Snow claims another casualty as BAA chalks up big loss

The airports operator says it lost £24m to the big freeze. Does it only have itself to blame?

by Emma Haslett
Last Updated: 19 Jul 2011
Another casualty of the pesky cold snap, and a predictable one at that: Spanish-owned airports operator BAA said today that it lost £24m as a result of the snow grounding hundreds of flights just before Christmas. The worst-affected airport, Heathrow, lost a painful £19m. The big question for BAA and its shareholders, though, is whether management could have done more. After all, £24m buys you a lot of snow ploughs.

According to figures released by BAA today, a total of 7.2m passengers used its six airports during December – 10.9% fewer than during the same month in 2009, and 0.6% lower than expected. Heathrow itself saw 4.8m passengers pass through, 9.5% lower than the previous year. But while it might have suffered the most financially, other airports saw bigger drops in passenger numbers: Edinburgh sank 18.4%, while Glasgow fell by 15.3%, Stansted dropped by 10.9% and Aberdeen was down by 8.3%.

BAA has already had complaints from the airlines, who were quick to point out that while Heathrow was buried under a blanket of snow, nearby Gatwick (which was sold by BAA in 2009 as part of an agreement with the Competition Commission) managed to operate relatively normally. In fact, so incensed was Virgin Atlantic that last week, it refused to pay its operator fees to BAA until it sees the results of an inquiry into the chaos (not due until March).

The problem, some say, is that - unlike Gatwick - BAA failed to invest sufficiently in snow ploughs and de-icing equipment. Now in terms of preparation, this is clearly a difficult balancing act for any infrastructure operator: heavy snow may have caused chaos twice last year, but it's still a relatively uncommon occurrence in the UK. On the other hand, BAA is particularly sensitive to charges like this, because there's already a perception that Spanish owner Ferrovial is more worried about servicing its massive debts than investing in our airports. The fact is that it simply can’t afford to keep having fiascos like this – particularly at Heathrow. We just can’t have the UK’s most important transport hub brought to a standstill for avoidable reasons – and if BAA doesn’t wise up to this fast, the Government is likely to make it.
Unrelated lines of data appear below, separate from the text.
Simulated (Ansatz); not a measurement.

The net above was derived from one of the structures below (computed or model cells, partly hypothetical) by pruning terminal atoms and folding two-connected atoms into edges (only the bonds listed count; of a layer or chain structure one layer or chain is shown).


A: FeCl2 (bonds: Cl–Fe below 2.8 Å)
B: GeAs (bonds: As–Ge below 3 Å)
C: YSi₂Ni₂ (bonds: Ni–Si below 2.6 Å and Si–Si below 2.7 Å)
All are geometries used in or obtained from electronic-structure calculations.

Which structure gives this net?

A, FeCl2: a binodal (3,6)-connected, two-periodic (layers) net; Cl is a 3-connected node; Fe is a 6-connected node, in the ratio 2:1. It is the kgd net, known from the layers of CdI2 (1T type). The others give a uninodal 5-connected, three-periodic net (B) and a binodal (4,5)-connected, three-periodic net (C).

BAA CEO Colin Matthews naturally begs to differ, pointing out that the BAA is currently going through a ‘£1bn-a-year investment programme’. Our advice would be that as well as ‘winning back confidence, upgrading our terminals and doing whatever it takes to improve people’s journeys’, he might want to squeeze a couple of snow ploughs into that budget. It'll probably save money in the long run, as well as appeasing some of those disgruntled airlines.